Natalie's parents are taking her and her three best friends on a cruise for her seventeenth birthday. A sail-a-bration, they call it. But it's only been a few short months since Natalie's boyfriend died in a tragic accident, and she wants to be anywhere but here.
Then she meets a guy on the first night and sparks fly. After a moonlit conversation on a secluded deck of the ship, Natalie pops down to her cabin to get her swimsuit so they can go for a dip. But when she returns, he's gone. Something he said makes her think he might have . . . jumped? No, he couldn't have.
But why do her friends think she's crazy for wanting to make sure he's okay? Also, why do they seem to be hiding something from her? And how can she find him when she doesn't even know his name? Most importantly, why is the captain on the intercom announcing the urgent need for a headcount?
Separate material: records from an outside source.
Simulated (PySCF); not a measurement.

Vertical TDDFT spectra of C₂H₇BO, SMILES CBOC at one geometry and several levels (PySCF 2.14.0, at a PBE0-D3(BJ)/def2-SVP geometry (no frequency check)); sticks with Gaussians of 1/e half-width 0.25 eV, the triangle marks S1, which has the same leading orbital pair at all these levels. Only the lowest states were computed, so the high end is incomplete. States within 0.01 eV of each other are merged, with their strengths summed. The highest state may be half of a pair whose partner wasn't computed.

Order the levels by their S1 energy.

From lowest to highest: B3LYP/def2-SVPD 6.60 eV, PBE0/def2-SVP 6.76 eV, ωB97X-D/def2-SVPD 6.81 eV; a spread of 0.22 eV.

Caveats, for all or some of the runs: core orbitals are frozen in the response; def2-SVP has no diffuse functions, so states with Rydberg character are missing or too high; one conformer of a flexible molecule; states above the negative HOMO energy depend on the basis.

With her signature thrilling storytelling, the author of The Leaving and The Possible explores our vulnerability to the power of suggestion--and the lies we tell others and ourselves--in a twisting, Hitchcock-inspired mystery with high stakes and dark secrets.
PUBLISHERS WEEKLY
Altebrando (The Leaving) gives a nod to Alfred Hitchcock in this taut thriller set over the course of a seven-day cruise. Natalie's boyfriend recently died in a car crash, and her parents take her and three best friends on a birthday "sail-a-bration" in an effort to help her move on. Within hours of leaving port, Natalie meets a handsome, mysterious boy and for the first time she feels interest in someone new but he soon disappears, and he may have gone overboard. Altebrando writes in a spare, detached prose style, befitting her emotionally distant protagonist and the unsettling circumstances. The cruise ship setting becomes increasingly claustrophobic, as Natalie and her friends struggle under the weight of their own secrets. An eeriness pervades each reveal, as Natalie searches for the mystery boy and uncovers clues even as her friends begin to wonder if he actually exists. Natalie's romance with another boy on the ship somewhat detracts from the psychological intensity of the story, but this is a fast-paced and complicated mystery filled with uncertainty and dread. Ages 13 up.